If you live with other people, then hopefully this step shouldn’t be too hard. However, for those who don’t live with family or housemates, working from home can feel isolating at times. If you do live alone, first ask yourself whether working remotely is a practical way for you to work, considering you won’t have regular human interaction while at home. If you notice your mental health starting to suffer due to a lack of human interaction, then permanent remote working may not be for you.
But if you do decide to continue working from home, there are ways to keep those channels of communication open to boost your mental wellbeing. A phone call with a colleague rather than an instant message, for example, can be greatly beneficial. Not only is communication clearer in spoken conversation as there is less chance for misunderstandings, speaking aloud to another person can help end feelings of loneliness.

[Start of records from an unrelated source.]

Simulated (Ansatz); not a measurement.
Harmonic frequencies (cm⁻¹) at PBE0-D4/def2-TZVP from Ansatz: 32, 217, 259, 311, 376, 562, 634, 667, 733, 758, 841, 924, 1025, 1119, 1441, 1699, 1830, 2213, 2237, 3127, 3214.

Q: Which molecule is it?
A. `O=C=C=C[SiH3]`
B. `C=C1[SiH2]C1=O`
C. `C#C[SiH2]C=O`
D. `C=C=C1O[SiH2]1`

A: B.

And even if your house is full of people and you’re never short of conversation, you still need to make efforts to communicate with your colleagues who you don’t see face to face as much as you used to. Your colleagues are always just a message or phone call away. Just because you aren’t physically in the same room as them, this doesn’t mean that communication must be limited. Platforms such as Zoom, Microsoft Teams and Slack have been designed to aid communication between work colleagues, so you should use them to your advantage.
So, there we have it. Working from home doesn’t have to be an isolating experience, as there are ways that we can adapt our behaviours to protect our mental health and boost our mood. However, there is no reason to feel as though you should continue working from home if you don’t want to. Many of us get a lot out of in-person conversation with our colleagues and that is a perfectly good reason to return to the office.